Laurentian Bank is reporting a 33% increase in profit, due in part to the sale of its debit and credit-card transaction processing businesses.

Laurentian said today that it earned $13.7 million, or 31¢ a share, for the third quarter ended July 31. That compared with $10.3 million, or 29¢ a share, a year ago.

Revenue dropped to $121.2 million from $148.3.

The bank said it made $5.6 million on the sale of its debit and credit-card processing businesses. That move followed Laurentian’s sale of 57 branches in Ontario and Western Canada in 2003 to TD Bank in a move to focus on Quebec, its home market.

Laurentian’s provision for credit losses during the most recent quarter dropped by more than one-third to $10.9 million from $16 million, although it was up slightly from $10.5 million in the second quarter.
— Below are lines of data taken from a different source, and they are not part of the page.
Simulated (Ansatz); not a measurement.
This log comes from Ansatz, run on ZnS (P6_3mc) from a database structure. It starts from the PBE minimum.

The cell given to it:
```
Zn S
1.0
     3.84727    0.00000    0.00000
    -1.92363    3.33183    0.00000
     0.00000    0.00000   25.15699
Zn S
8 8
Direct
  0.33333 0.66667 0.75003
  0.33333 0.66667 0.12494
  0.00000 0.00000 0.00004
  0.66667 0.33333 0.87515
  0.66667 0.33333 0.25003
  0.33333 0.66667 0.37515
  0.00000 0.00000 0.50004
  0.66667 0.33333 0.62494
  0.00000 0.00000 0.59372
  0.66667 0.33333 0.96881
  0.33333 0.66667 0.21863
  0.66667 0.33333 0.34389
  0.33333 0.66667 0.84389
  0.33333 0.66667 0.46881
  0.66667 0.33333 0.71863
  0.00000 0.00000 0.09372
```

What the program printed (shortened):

The bank also said earnings were depressed by lower revenues from treasury and financial market operations due to the recent rise in interest rates.

“The steps that we have taken over the last 18 months have improved our competitive positioning,” Raymond McManus, president and CEO of Laurentian, said in a news release.

However, he warned the bank is facing lower demand for commercial credit. “Although this should not substantially compromise our 2004 objectives, it may be reason for concern in 2005 and 2006,” he said.